MIT studies controlling bubble formation on electrodes for carbon-capture systems
Using electricity to split water into hydrogen and oxygen can be an effective way to produce clean-burning hydrogen fuel, with further benefits if that electricity is generated from renewable energy sources.
But as water-splitting technologies improve, often using porous electrode materials to provide greater surface areas for electrochemical reactions, their efficiency is often limited by the formation of bubbles that can block or clog the reactive surfaces.
Now, a study at MIT has for the first time analysed and quantified how bubbles form on these porous electrodes. The researchers have found that there are three different ways bubbles can form on and depart from the surface, and that these can be precisely controlled by adjusting the composition and surface treatment of the electrodes.
The findings could apply to a variety of other electrochemical reactions as well, including those used for the conversion of carbon dioxide captured from power plant emissions or air to form fuel or chemical feedstocks. The work is described today in the journal Joule, in a paper by MIT visiting scholar Ryuichi Iwata, graduate student Lenan Zhang, professors Evelyn Wang and Betar Gallant, and three others.
“Water-splitting is basically a way to generate hydrogen out of electricity, and it can be used for mitigating the fluctuations of the energy supply from renewable sources,” says Iwata, the paper’s lead author. That application was what motivated the team to study the limitations on that process and how they could be controlled.
Because the reaction constantly produces gas within a liquid medium, the gas forms bubbles that can temporarily block the active electrode surface. “Control of the bubbles is a key to realizing a high system performance,” Iwata says. But little study had been done on the kinds of porous electrodes that are increasingly being studied for use in such systems.
The team identified three different ways that bubbles can form and release from the surface. In one, dubbed internal growth and departure, the bubbles are tiny relative to the size of the pores in the electrode. In that case, bubbles float away freely and the surface remains relatively clear, promoting the reaction process.

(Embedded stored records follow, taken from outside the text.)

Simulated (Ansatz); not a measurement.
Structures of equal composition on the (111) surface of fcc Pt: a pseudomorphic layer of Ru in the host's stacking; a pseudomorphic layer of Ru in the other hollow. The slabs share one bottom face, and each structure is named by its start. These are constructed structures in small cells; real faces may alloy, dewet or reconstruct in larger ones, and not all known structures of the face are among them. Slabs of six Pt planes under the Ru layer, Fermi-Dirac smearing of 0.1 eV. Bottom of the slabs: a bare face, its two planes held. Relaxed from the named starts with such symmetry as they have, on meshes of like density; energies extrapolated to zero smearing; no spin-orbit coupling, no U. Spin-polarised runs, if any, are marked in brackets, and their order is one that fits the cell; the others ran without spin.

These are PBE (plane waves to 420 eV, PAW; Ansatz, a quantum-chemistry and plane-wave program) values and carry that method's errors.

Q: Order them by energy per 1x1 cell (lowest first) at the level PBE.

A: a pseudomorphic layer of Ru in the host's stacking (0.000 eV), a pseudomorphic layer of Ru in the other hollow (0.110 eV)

In another regime, the bubbles are larger than the pores, so they tend to get stuck and clog the openings, significantly curtailing the reaction. And in a third, intermediate regime, called wicking, the bubbles are of medium size and are still partly blocked, but manage to seep out through capillary action.
The team found that the crucial variable in determining which of these regimes takes place is the wettability of the porous surface. This quality, which determines whether water spreads out evenly across the surface or beads up into droplets, can be controlled by adjusting the coating applied to the surface. The team used a polymer called PTFE, and the more of it they sputtered onto the electrode surface, the more hydrophobic it became. It also became more resistant to blockage by larger bubbles.
The transition is quite abrupt, Zhang says, so even a small change in wettability, brought about by a small change in the surface coating’s coverage, can dramatically alter the system’s performance. Through this finding, he says, “we’ve added a new design parameter, which is the ratio of the bubble departure diameter [the size it reaches before separating from the surface] and the pore size. This is a new indicator for the effectiveness of a porous electrode.”
Pore size can be controlled through the way the porous electrodes are made, and the wettability can be controlled precisely through the added coating. So, “by manipulating these two effects, in the future we can precisely control these design parameters to ensure that the porous medium is operated under the optimal conditions,” Zhang says. This will provide materials designers with a set of parameters to help guide their selection of chemical compounds, manufacturing methods and surface treatments or coatings in order to provide the best performance for a specific application.
While the group’s experiments focused on the water-splitting process, the results should be applicable to virtually any gas-evolving electrochemical reaction, the team says, including reactions used to electrochemically convert captured carbon dioxide, for example from power plant emissions.
Gallant, an associate professor of mechanical engineering at MIT, says that “what’s really exciting is that as the technology of water splitting continues to develop, the field’s focus is expanding beyond designing catalyst materials to engineering mass transport, to the point where this technology is poised to be able to scale.” While it’s still not at the mass-market commercialisable stage, she says, “they’re getting there. And now that we’re starting to really push the limits of gas evolution rates with good catalysts, we can’t ignore the bubbles that are being evolved anymore, which is a good sign.”
The MIT team also included Kyle Wilke, Shuai Gong, and Mingfu He. The work was supported by Toyota Central R&D Labs, the Singapore-MIT Alliance for Research and Technology (SMART), the U.S.-Egypt Science and Technology Joint Fund, and the Natural Science Foundation of China.